Juun: My mother is interested in fashion and around 3 years ago while I was serving in the military she bought me books like The Sartorialist. After the military I resumed college for a semester and then took a break and went to Vancouver with the intent to study English for six months. During my last month in Vancouver I decided that I also had to visit Los Angeles and New York. I got to New York just in time for New York Fashion Week and I was really interested in seeing what it was all about. On the first day I saw Nick Wooster and I thought that this was a really great chance so I bought a camera and started shooting 4 days in a row.
Were you by yourself? Or did you meet up with other Korean street fashion photographers?
Juun: Yeah, I was by myself. But I saw some famous Korean photographers guys and I approached HB Nam to say that I was his fan. He’s actually the first Korean street photographer to become well known, back in 2011. He’s been featured in some Korean reality tv shows, he released a book and it really influenced others to get into street fashion photography too.
So what happened next?
Juun: I came back to Korea on October 2014 and I still had around 5 months before the following semester started, so I sent emails to some Korean fashion magazines. Camscon, a digital street fashion platform recruited me as a full time photographer. I started shooting for them the following week.
That escalated quickly!
Juun: Yeah, I really had absolutely no experience prior to shooting at New York Fashion Week. My father likes photography though, it’s his main hobby. He has alot of cameras and I received one from him to start shooting in Seoul.
How was it becoming part of the street fashion photography community in Seoul?
Juun: When I first came out to shoot in Sinsa I didn’t have any fellow photographer friends. But after I became friendly with one, he introduced me to the others. Everyone was surprised when I started going out shooting here in Seoul because for a rookie I had the best gear.
Was it difficult to maintain your own style when there were so many others practicing street fashion photography too?
Juun: It was really hard. These days there’s around ten photographers shooting in Sinsa when it gets really busy, when the weather is nice. And actually I felt bored about how it works. We would stand in the same spot for 5 hours and wait for fashionable people to pass by. There’s alot of fashionable people of course, but we would look for those who are extraordinary and those would come by once or twice a day. I would do it 6 days a week. It was exhausting and I questioned what I was doing so I started doing my own kind of photography off the street.

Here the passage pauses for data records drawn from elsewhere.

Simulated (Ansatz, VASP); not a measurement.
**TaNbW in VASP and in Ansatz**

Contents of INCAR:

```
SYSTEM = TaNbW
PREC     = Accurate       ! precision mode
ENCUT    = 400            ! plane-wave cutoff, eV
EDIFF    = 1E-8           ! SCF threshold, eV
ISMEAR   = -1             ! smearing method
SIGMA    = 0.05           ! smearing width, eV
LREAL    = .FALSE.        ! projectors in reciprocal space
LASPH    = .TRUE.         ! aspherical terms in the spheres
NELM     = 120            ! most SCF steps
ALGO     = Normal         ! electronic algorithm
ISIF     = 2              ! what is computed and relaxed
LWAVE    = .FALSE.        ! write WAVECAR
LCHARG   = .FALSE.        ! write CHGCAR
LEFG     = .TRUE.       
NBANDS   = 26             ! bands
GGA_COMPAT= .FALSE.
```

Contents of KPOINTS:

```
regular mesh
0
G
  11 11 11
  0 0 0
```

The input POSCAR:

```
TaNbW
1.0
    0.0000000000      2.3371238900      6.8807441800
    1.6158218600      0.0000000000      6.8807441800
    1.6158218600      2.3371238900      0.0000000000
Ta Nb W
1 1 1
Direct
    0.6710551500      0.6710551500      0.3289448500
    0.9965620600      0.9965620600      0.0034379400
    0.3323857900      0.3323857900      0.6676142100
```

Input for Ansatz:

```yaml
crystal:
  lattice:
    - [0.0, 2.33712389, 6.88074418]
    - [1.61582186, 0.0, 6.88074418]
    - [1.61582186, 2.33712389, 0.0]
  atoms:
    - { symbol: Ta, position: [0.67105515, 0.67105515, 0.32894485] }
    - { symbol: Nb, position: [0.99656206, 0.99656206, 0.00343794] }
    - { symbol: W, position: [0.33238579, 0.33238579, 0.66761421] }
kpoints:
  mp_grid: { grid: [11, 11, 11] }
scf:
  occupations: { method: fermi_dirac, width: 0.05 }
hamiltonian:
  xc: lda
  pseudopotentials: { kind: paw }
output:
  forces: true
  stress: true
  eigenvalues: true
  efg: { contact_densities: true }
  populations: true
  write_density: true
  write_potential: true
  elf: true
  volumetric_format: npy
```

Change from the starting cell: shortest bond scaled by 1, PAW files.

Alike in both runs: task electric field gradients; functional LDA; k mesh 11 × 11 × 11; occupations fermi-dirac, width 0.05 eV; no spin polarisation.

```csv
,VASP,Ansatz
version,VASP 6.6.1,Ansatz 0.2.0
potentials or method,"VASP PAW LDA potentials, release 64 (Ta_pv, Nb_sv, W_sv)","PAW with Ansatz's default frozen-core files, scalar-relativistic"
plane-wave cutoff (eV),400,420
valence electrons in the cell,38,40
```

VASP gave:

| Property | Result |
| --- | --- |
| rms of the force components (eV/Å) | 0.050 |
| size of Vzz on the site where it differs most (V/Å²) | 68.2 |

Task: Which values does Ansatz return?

So being a street photographer isn’t exciting anymore?
Juun: It’s exciting. Meeting new people is exciting, but I came to realize that it wasn’t for me. I wanted to take special photos, but when that special subject appeared we all shot them. We don’t get alot of time to shoot the person. When I’m taking a photo someone else is waiting to take their photo right after. We surround the person and it made me feel uncomfortable because maybe the person being photographed would feel a bit burdened to be in this sort of mechanical system where everyone takes their photo one after another.
Also I only use the ‘one-shot’ strategy where I only take a single shot every time I press the shutter button. If I were to take more than twenty shots in burst mode, it’s up to chance. Of course i’ll get a good shot. But I prefer taking just two or three and picking the best from there, it makes the process more authentic for me.
In New York City you can stand in the street and take a photo of anybody passing by without asking for permission, but not in Korea due to certain laws that restrict that...
Juun: Yeah that’s right. That's why the most common method in Korea is to just ask the model to stand and then you take a photo. But actually there’s also photographers who take photos of the models walkingto replicate the candid style of street photography in other countries. It’s really awkward to stage all of that in my opinion. The process of asking them to walk a certain way and pretending to be natural and candid, it’s not my style.
/Seoul Fashion Week FW15
It seems that the only place where you don't have to ask for permission is at Seoul Fashion Week.
Juun: Yeah, anything goes at Seoul Fashion Week (laughs).
/Adulescent 2015 -
So Juun, you don't do street photos anymore. Tell us about how your fashion label Adulescent came about!
Juun: Adulescent was launched on July 1, 2015, after 6 months of planning. I have a friend in university who’s a bit older than me. We talked alot and decided that we wanted to do something. We weren’t sure what, but just something. You know in Korea many young people are restricted by the environment, they can’t do what they want. So at first we thought of spreading the message of don’t grow up, just do what you want. We thought about how to spread the message and we chose to start a clothing brand with that message as the brand identity.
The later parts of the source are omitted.